Day 161 – 21.12.2015
Cambodia. Phnom Penh
This morning was clearly girly time. Stéphane was not so interested in going to the Apsara Art Association to see some traditional Khmer dance and stayed in the guesthouse to work a few hours.
In the Lonely Planet I had read that their dance classes could be visited from 7:30 am until 10:30 am. So we left the guesthouse even without breakfast to be there not too late. Our tuk tuk found the street and drove straight past the number. I didn’t even have a chance to say something. At some point I got him to turn around and we started to look again for the right address. Eventually we found it only to be standing in front of closed doors. I got the Lonely Planet out, called the number and was told the school had closed. Great ! So we took the same tuk tuk back to the guesthouse and had breakfast. Perfect beginning to a new day 🙂
After breakfast I called the school number again to ask for some ideas where we might have a chance to see some Apsara dancing and was advised to go to the Royal University of Fine Art, which was perfect since we wanted to visit the Royal Palace this afternoon anyway and both are just next to each other.

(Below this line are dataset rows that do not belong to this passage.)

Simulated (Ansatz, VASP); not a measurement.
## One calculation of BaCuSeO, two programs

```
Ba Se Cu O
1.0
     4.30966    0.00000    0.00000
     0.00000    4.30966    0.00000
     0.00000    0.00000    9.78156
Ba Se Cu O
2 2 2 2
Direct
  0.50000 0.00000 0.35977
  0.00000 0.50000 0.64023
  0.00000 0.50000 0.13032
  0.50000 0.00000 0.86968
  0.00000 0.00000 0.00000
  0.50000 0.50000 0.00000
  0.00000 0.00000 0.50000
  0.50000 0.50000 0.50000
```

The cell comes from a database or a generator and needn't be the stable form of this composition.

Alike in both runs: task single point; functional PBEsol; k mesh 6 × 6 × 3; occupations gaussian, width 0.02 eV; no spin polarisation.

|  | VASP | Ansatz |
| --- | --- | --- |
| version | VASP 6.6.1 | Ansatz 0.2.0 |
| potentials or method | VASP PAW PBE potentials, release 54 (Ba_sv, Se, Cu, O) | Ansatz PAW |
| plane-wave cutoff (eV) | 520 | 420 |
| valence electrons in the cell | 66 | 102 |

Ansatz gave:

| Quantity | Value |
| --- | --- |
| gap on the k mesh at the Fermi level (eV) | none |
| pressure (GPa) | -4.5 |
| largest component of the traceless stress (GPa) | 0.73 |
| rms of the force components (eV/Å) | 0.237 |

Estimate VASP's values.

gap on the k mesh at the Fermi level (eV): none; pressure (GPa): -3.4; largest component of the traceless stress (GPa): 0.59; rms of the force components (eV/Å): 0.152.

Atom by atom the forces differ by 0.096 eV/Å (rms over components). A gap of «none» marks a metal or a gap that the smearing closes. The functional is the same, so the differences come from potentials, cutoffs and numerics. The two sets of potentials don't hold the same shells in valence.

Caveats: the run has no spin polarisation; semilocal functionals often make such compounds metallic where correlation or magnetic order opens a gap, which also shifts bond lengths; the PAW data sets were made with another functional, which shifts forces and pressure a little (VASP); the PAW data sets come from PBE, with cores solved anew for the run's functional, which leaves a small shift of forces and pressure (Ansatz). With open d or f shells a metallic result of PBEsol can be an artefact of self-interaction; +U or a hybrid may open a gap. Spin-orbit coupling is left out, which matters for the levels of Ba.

Off we went towards the Royal University but in fact never made it because we found by poor chance probably my favorite street in Phnom Penh and needed virtually hours for a couple of 100 meters.
Street No. 240 in Phnom Penh
- designer cloths – pretty but too expensive four our budget
- Ds books – second hand book shop with cafe in the back
- 🙁 when I wanted a drink there was nobody to do it
- 🙁 the books are pretty expensive
- 🙁 the girls in the shop are very busy doing nothing, they could spend their time putting some more order into the stock, but I guess that would be work
- 🙁 after having waited for ages for the drink, the prices on the wall were outdated, which I only found out when I wanted to pay
- 🙂 very impressive selection of fiction, non-fiction, travel, children’s book etc
- Mekong Quilts – amazing products, unfortunately too big to take home
- The Shop – chocolate bonanza
- The Shop – Bakery and Bistro
- 🙂 great food in a beautiful bistro setting
- 🙂 more seats in the backyard
… shall I continue…? This is THE street and it leads directly to the Royal Palace 🙂
When Stéphane finished his work, he joined us for lunch. And with an ice cream in our hand we walked towards the Royal Palace. (note… just in front of the chocolate place we met the 2 German women, who we had met in Laos on 4000 islands while swimming in the Mekong on our day on Don Khon)
Being the official residence of the King, parts of the massive palace compound are closed to the public. (Lonely Planet)
Let’s just have a bit of history. To get a feeling of how power, influence and money are working in Cambodia, one has only to read a few lines of the late King’s Biographie: twice king of Cambodia (1941–55 and 1993–2004), who also served as prime minister, head of state, and president.
And the Royal Palace is a MUST when one is in Phnom Penh. The cloth rules to get in are just as strikt as in Angkor Watt. So Stéphane in his shorts was at risk not to get in at all. I put my trouser legs back on, put a long sleeved t-shirt on top and he loosened his belt a bit, so that he could pull the shorts down slightly. It worked. But since the King doesn’t have much money, the entrance fee is for all people older than 6 years 6.25 US Dollar. Children pay the full price so that the King can pay for his next meal. I do understand that. We have talked to the girls and have explained that we can’t help every beggar we meet on the street but that in between we do our share. So today we helped the King and to make the most of the money spent we challenged ourselves to take a family photo in front of every stop on the official map but we failed miserably.
That is all we managed. The problem is the time. The Royal Palace is open in the morning for 2 hours and in the afternoon for 3 hours. We were there around 2:30 pm and were one of the last to leave the compound just before 5 pm. There is so much to see and so little time that in the end it was a rush and we got on each others nerves.
The Silver Pagoda is definitely one of the nicest things I have seen here. It is a bit like the British crown jewels.
Within the Royal Palace compound is the extravagant Silver Pagoda, the floor of which is covered with five tons of gleaming silver. […] The staircase leading to the Silver Pagoda is made of Italian marble. Inside, the Emerald Buddha […] In front of the dais stands a life-sized gold Buddha decorated with 9584 diamonds, the largest of which weighs 25 carats. Created in the palace workshops during 1906 and 1907, the gold Buddha weighs in at 90kg. Directly in front of it, in a Formica case, is a miniature silver-and-gold stupa containing a relic of Buddha brought from Sri Lanka. To the left is an 80kg bronze Buddha, and to the right a silver Buddha. On the far right, figurines of solid gold tell the story of the Buddha. (Lonely Planet)
The Silver Pagoda was mainly left untouched by the Khmer Rouge, apparently trying to show that they preserved their country’s culture and inheritage.
Totally tired and sweaty we left the Palace and went for a drink in a bar overlooking the city. Nice. Stylish. Above our budget. And we underdressed.